Third: The unfair equalization system Kenney dislikes was set, in its latest five-year incarnation, by the federal government of Stephen Harper, I hope after discussion with ministers including his Alberta star, Jason Kenney. This doesn’t relieve Kenney of his right to complain now, but I’m damned if I’m going to resist pointing it out.

Fourth: Scott Moe’s proposed improvement to equalization is silly. Cut the program in half, and distribute half to the provinces on a per-capita basis? That means it… stops being equalization. The largest net effect of Moe’s proposed changes, as Tombe has pointed out, would be to reduce payments to Quebec (Saskatchewan and Alberta readers: Yay!) and increase payments to Ontario (Saskatchewan and Alberta readers: Huh?). Meanwhile there are other transfer programs, including the main health transfer, which are distributed per capita already.

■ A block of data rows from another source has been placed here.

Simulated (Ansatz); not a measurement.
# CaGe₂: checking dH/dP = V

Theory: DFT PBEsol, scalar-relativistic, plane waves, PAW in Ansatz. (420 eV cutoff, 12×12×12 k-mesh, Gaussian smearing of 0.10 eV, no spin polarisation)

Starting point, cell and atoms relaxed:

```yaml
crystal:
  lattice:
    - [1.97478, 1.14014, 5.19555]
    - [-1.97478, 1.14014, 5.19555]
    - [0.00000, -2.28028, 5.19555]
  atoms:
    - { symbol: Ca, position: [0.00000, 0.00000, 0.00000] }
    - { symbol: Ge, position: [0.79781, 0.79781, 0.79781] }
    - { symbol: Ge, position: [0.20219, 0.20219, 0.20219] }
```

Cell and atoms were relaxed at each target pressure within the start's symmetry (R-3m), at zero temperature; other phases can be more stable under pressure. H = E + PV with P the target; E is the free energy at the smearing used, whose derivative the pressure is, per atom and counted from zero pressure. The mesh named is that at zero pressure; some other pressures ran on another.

But if we tried to forbid governments from making odd or self-interested arguments, it’s hard to know where we’d stop in this country. Saskatchewan and Alberta have every right to propose changes. So it’s surprising to hear, just as those provinces thought they were beginning to make their cases, that Trudeau and Morneau and, through its budget vote, the whole Parliament of Canada have declared the whole conversation already over.

Either the feds have pulled a fast one that’s horrendous even by the fabulously lax standards of federal governments rigging the transfer system (here’s a fun walk down memory lane)—or Scott Moe really needs to fire whoever was supposed to keep him briefed on changes in the transfer system.

When I came to work this morning, I had no idea which of the two it was. I was inclined to believe it’s Morneau’s fault. But Morneau’s office has coughed up a paper trail that complicates matters a bit. I’ll show you what they showed me and you can judge.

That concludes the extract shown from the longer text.